Arafat's Death A Reminder Of Palestinian Struggle


The Arab world is enormous and complex. In today's world of terrorism and radical groups, it's important not to lump all Arabs or all Muslims into one mound of extremism.

The death of Palestinian leader, Yasser Arafat, is not the passing of another guy with a cloth on his head -- Arafat spent his whole life sacrificing and fighting for justice for a people without a country.

Palestinians are the largest nation of people without a nation-state. They are among the most highly-educated refugees in the world. Arafat, himself, was educated as an engineer in Egypt before leaving his safe and comfortable world behind to fight for the rights of his people.

While Israel has a right to a homeland, Palestinians have been designated to the barren regions of the West Bank and Gaza Strip -- millions of people forced on to what are the size of two small American Indian reservations. After relentless attacks, cities like Ramallah are nothing but rubble.

Few can excuse the radical militant Palestinian groups who have used suicide bombings to kill innocent Israeli citizens, yet Israel's Prime Minister, Ariel Sharon, in his career as an agent with Mosad (Israeli CIA) and as defense minister in the 1980s, has ordered the killing of hundreds of thousands of innocent Palestinian people. Sharon ordered the bombings of two Palestinian refugee camps in 1982 that killed thousands of women and children. As prime minister, he continues the pillaging.
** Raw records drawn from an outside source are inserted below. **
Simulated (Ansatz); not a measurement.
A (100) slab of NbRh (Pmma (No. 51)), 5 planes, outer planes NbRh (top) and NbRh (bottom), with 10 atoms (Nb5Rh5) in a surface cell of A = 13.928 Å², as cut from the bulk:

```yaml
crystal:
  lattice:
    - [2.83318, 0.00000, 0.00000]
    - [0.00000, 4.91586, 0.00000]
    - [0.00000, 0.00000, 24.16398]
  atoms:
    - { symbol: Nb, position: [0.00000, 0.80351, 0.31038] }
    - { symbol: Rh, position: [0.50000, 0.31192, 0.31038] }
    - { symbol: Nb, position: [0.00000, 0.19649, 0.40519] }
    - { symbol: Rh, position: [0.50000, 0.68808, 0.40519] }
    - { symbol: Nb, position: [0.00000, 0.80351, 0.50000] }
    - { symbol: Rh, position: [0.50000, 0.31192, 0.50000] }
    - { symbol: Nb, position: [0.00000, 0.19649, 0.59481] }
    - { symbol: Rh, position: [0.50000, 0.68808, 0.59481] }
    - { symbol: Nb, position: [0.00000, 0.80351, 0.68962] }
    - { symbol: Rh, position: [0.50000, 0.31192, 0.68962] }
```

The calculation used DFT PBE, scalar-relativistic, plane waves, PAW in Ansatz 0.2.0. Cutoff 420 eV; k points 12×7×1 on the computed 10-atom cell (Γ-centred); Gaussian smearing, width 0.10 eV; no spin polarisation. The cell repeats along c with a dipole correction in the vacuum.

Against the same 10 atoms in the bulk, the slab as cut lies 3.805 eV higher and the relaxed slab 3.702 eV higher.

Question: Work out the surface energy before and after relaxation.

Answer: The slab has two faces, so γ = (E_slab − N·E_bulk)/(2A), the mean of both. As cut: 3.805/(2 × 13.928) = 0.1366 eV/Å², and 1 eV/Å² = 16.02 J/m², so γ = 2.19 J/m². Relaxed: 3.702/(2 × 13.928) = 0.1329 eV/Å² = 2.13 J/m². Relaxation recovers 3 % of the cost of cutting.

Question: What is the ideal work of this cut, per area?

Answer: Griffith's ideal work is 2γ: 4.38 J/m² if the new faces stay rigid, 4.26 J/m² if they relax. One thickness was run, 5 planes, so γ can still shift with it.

Ironically, the Palestinian people seek exactly what Jews were looking for when the state of Israel was created -- an identity and a homeland -- a nation with a nation-state.

Peace rallies drawing thousands of people in Israel show that many Israelis are in favor of a compromise, yet Israeli leaders aggravate the situation by permitting Israelis to build settlements on what remains of Palestinian-occupied land.

Israel is a sophisticated country that has historically received a great deal of economic support from the U.S. They have the money and weaponry to demolish what remains of Palestine, but are cognizant that they are surrounded by countries sympathetic to the Palestinian people.

All one has to do is watch CNN and see the devastation of what little infrastructure was in the Gaza Strip and the West Bank to know that things have never been worse for the Palestinian people. And now they have lost the man who made their struggle known to the world.

It's evident to me that the Bush administration's attempts to guide a peace process have been anemic at best and Sharon has undone any progress accomplished in the last decade.

People may see Arafat as a terrorist, but in my view, Ariel Sharon is no better, and until Israel has new leadership, peace will never come to the region.